Mon, Dec 10, 2007 - Page 13 News List

On the edge of pop

Martin Kierszenbaum has been flirting with the boundaries of mainstream music by spotting performers and establishing them as stars far removed from their native countries

By Jeff Leeds  /  NY TIMES NEWS SERVICE , LOS ANGELES

Martin Kierszenbaum, president of Cherrytree Records, a small specialty unit of the music industry heavyweight Interscope Records, in his office in Santa Monica, California, last month.

PHOTO: NY TIMES NEWS

Leslie Feist, a former punk rocker from Calgary, Alberta, now known professionally as the indie torch singer Feist, recorded her 2004 album, Let It Die, in Paris. But if listeners detect any hint of French flavoring, she insisted, it is entirely imaginary.

"If I'd said, 'Oh, I made my record in Istanbul,' then everyone would be like, 'We can hear the sweetened mint tea in small glass cups,"' she said. "Like, 'We can just feel the hookah smoke running through the veins of the songs.' People need a context to understand things through. In reality, I had no intention to stay in France. I was going to take this and go tour where it made sense."

So it came as little surprise that Feist - whose cosmopolitan touch and offbeat voice are on display on her newest album, The Reminder, which earned her a Grammy nomination Thursday - drew the attention of Martin Kierszenbaum. Kierszenbaum, who is president of international operations for the record industry heavyweight Interscope Records, signed Feist as the first artist to his own minilabel, Cherrytree Records.

LOCAL REPERTORY

Though Kierszenbaum devotes much of his energies to devising global marketing plans for big Interscope acts like Nelly Furtado and 50 Cent, with Cherrytree he has been quietly flirting with the boundaries, artistic and geographic, of mainstream pop by scouting performers from around the world and trying to establish them as stars far removed from their native countries.

In addition to Feist, for whose work Cherrytree secured the domestic rights, Kierszenbaum, 40, is betting on acts, including the Pipettes, a Ronettes-inspired British girl group that is percolating in Japan; and Flipsyde, a Latin-tinged rap collective from Oakland, California, with a hit in Germany. Next stop: Robyn, a Swedish pop singer who is making her return to the US.

Kierszenbaum said such acts reflected his bent toward musicians who are "inside the pop tradition, but push the envelope."

But he acknowledged that his choices also reflected a dramatic shift in global sales patterns. Though corporate-owned record labels continue to rely heavily on exports of English-speaking stars, mainly from the US, the top sellers in many countries increasingly are albums released by homegrown acts.

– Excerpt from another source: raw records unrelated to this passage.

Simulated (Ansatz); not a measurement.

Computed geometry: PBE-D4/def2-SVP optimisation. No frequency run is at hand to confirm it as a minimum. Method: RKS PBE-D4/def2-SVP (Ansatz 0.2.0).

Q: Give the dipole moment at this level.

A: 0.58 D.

Sales began shifting more than a decade ago. In 2000 roughly 68 percent of worldwide sales derived from so-called local repertory - artists working in their native country - up from 58 percent in 1991, according to the International Federation of the Phonographic Industry, a trade group in London. Though US stars like Beyonce and the Red Hot Chili Peppers still connect with fans in territories around the world, the ranks and global appeal of major US acts appear to be waning, many music executives say. In Spain, for instance, only one American album - the soundtrack to High School Musical 2 - is in the most recent Top 10 chart.

The surge by foreign talent has arisen partly from the spread of state-of-the-art recording equipment and software, as well as the expansion of previously limited avenues for promotion. MTV, for example, has started more than 50 music-video channels customized for viewers in Europe, Asia and other regions. The decline of an American presence among acts abroad also stems from old-fashioned cultural differences: Genres that fed a domestic boom in the 1990s, including country music and certain strains of rap, do not sell as well overseas.